Michael Ashcroft QC and Oliver Caplin, instructed by Ince & Co LLP, for Sea Powerful II, the owners of The “Zagora”

The other parties, SCIT Services Ltd, SCIT Trading Ltd and Xiamen C&D Minerals Co Ltd were not represented



The discharge port agent acted on behalf of the person named in the letter of indemnity as the person to whom delivery of the cargo was to be made. Thus, the shipowners were entitled to the protection under a letter of indemnity. The same would have been the case if the owners had an honest belief that the discharge port agent was acting on behalf of the person named in the letter of indemnity, where that was not in fact the case.

This note has been contributed by Pak Hei Li, LLB(Hons), PCLL (University of Hong Kong).


On 21 October 2013, SCIT Trading Ltd (“SCIT Trading”) agreed to sell some iron ore (“Cargo”) to Xiamen C&D Minerals Co Ltd (“Xiamen”) on CFR terms. The contract of sale provided that the discharge port agent would be appointed by the buyer, Xiamen. On 6 November 2013, Xiamen sold the cargo to Cheongfuli Co Ltd (“Cheongfuli”), which was a company associated with Xiamen and the business of which was to collect payments under letters of credit. Cheongfuli, on 28 November 2013, sold the Cargo to Shanxi Haixin International Iron and Steel Co Ltd (“Shanxi Haixin”). This contract of sale also provided that the discharge port agent would be appointed by the buyer, Shanxi Haixin. In short, SCIT was the head seller and Shanxi Haixin the ultimate buyer.

SCIT Trading had a contract of affreightment with SCIT Services, which assumed responsibility for transportation of cargoes sold by SCIT Trading. On 19 November 2013, SCIT Services concluded a voyage charterparty with Oldendorff Carriers for the Cargo to be shipped from Koolan Island in Western Australia to the People’s Republic of China. The charterparty provided that the agents at the discharge port would be “Charterers’ agents” and that the owners/master would agree to discharge the Cargo against a letter of indemnity (in the event that an original bill of lading was unavailable).

Oldendorff Carriers had a long-term agreement with Oldendorff (Plaintiff) which agreed to provide tonnage to the former. On 3 December 2013, Oldendorff concluded a time charter trip on the NYPE form with the owners of Zagora (“Vessel”). The charterparty provided that the vessel would discharge the Cargo only if it received a faxed copy of the letter of indemnity issued by the charterers.

On 16 December 2013, Shanxi Haixin informed Xiamen that Lanshan was the discharge port and stated that the shipping agent was Rizhao Sea-Road Shipping Agency Co Ltd (“Sea-Road”). The nomination of discharge port and shipping agent was passed up the chain to SCIT Trading, SCIT Services, Oldendorff Carriers and then the owners.
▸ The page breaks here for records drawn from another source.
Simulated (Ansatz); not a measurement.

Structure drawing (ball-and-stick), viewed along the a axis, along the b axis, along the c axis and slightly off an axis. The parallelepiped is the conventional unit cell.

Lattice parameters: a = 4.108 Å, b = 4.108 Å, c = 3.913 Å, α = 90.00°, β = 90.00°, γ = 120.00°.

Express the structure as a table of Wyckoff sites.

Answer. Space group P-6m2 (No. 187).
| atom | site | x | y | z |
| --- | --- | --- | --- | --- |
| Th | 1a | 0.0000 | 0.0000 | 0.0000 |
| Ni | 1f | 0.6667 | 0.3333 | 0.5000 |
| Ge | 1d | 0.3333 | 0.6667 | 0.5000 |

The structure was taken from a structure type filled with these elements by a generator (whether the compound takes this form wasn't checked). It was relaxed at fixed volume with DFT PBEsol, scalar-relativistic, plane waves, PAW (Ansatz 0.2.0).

Anticipating the need for a letter of indemnity (“LOI”), the owners provided a copy of their standard form of LOI wording, which was then passed down the line to SCIT Services, SCIT Trading and Xiamen. When Xiamen passed on the form to Shanxi Haixin on 18 December 2013, Xiamen identified Sea-Road as the person to whom delivery ought to be made. However, when Xiamen provided SCIT Trading with the form, the form stated Xiamen as the person to whom delivery was to be made. This form was adopted as the LOI. On 19 December 2013, SCIT Services issued an LOI to Oldendorff Carriers and Oldendorff issued an LOI to the owners. On 20 December 2013, the owners informed the master that they had received an LOI for delivering the cargo to Xiamen. The master was instructed to deliver the cargo in accordance with the terms of the LOI and to keep a record of the name and ID number of the person who came on board for the discharge.

On 29 December 2013, the vessel berthed at Lanshan and a person, who identified himself as being with Sea-Road, boarded the vessel to handle discharge. Discharge was completed on 31 December 2013.

Eight months later, on 27 August 2014, the Vessel was arrested when it was at Lanshan again. Bank of China arrested the Vessel on the basis that it was the holder of the original bill of lading and that the Cargo was discharged without the production of it. The owners thus claimed an indemnity from Oldendorff pursuant to the LOI. Claims of indemnities pursuant to the related LOI were made down the chain. While the claims for an indemnity were heard by the English court, the claim asserted by the Bank of China was being litigated in China.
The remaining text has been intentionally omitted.